Thursday, September 4, 2014

Treason squared

The government has just announced it knows some 100 American citizens possessing United States passports have joined ISIL/ISIS/IS in Syria and Iraq. Apparently, there is an ongoing discussion about what to do about these people, who are presumably known to our intelligence and other agencies, if they return to this country.

There are two answers.

As enemy combatants, despite their American citizenship, they can and should be killed--if possible, after squeezing them for whatever intelligence they can provide.
On the other hand, if this gutless administration persists in treating them not as enemy combatants but instead as mere criminals,  right now, tomorrow, every one of them should be indicted for treason.

 There are three crimes expressly mentioned in the Constitution, only one of which is actually defined. Article I, Section 8, gives Congress power to punish counterfeiting, and to define and punish piracy, although neither is actually defined. 
However, Article III, Section 3, clearly provides that: "Treason against the United States, shall consist only in levying War against them, or in adhering to their Enemies, giving them Aid and Comfort. No Person shall be convicted of Treason unless on the Testimony of two Witnesses to the same overt Act, or on Confession in open Court." [My emphasis.] The federal treason statute tracks the constitutional provision.

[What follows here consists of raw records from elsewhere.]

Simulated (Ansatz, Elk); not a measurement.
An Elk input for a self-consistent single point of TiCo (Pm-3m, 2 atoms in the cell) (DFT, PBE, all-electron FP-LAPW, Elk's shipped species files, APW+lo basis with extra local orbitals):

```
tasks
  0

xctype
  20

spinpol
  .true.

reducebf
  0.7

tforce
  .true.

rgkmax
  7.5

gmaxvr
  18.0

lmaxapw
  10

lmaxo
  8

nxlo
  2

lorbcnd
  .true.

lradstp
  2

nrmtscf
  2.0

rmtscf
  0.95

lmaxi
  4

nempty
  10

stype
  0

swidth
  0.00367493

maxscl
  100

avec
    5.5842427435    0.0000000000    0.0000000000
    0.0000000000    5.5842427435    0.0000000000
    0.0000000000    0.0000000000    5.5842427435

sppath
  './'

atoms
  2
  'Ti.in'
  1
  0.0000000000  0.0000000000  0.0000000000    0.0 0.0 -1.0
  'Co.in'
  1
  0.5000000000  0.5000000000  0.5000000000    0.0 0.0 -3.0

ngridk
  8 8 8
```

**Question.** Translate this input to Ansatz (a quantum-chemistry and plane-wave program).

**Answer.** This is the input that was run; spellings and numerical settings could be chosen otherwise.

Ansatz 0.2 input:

As explained in the Holzers' book "Aid and Comfort":  Jane Fonda in North Vietnam (, the Supreme Court of the United States, has interpreted the constitutional and statutory crime of treason to require four elements for indictment and conviction: (1) an intent to betray the United States by "levying" or "adhering," (2) an overt act, (3) proved by two witnesses, (4) "providing aid and comfort."

In Hanoi Jane's case, she traveled to North Vietnam during hostilities, made broadcasts (tapes of which were relentlessly played to our POWs), held press conferences, provided photo ops for the Communists, attacked the United States and its leaders on Radio Hanoi, exploited American prisoners of war with whom she met, fraternized with North Vietnamese military and civilian leaders — and was thanked for her efforts by grateful, top level Communist leaders. This is why "Aid and Comfort" concludes that, given the law of treason and given Fonda’s conduct, there was more than sufficient evidence to support an indictment and conviction for treason.

Putting aside the "levying" prong of the crime--though the beheading of two American citizens would qualify, as would terrorist use of force against American air and ground forces--and focusing solely on the "adhering" prong, it is clear that the recent two decapitations--overt acts--of American journalists conducted by co-fighters of the American terrorists constitute "adhering to the enemy, giving aid and comfort." Two witnesses? Thanks to social media, the whole world is witness.

That leaves the most essential element of the crime of treason, a question of fact for a jury in the Fonda situation and in the case of the American terrorists: intent.

Only in rare cases can criminal intent be proved through direct evidence (for example, from an admission by the defendant). Because intent is a state of mind, almost always it must be proved indirectly. In the crime of treason, the Supreme Court of the United States has consistently ruled that the requisite element of intent can be inferred from a defendant’s overt acts. In Fonda’s case, a jury could have concluded from all that she said and did that her intent was to betray (i.e., harm) the United States.

Let's look at Edward Snowden. As it was with Tokyo Rose and Axis Sally during World War II, Hanoi Jane in Vietnam, and now Snowden hiding out in Russia, the touchstone of a successful treason prosecution--under either the Constitution or federal statute--is "intent." Juries found that the two women had it, and one could have found that Fonda did. Also Snowden.
So, too, a jury could find the American terrorists in Syria and Iraq are traitors and sentence them to death. More likely, pending treason indictments would at least keep them out of the United States.
Of our two remedies, however, killing them is more appropriate, let alone satisfying. If an Obamadrone couldn't do the job, surely our clandestine forces would be happy to take a stab at it.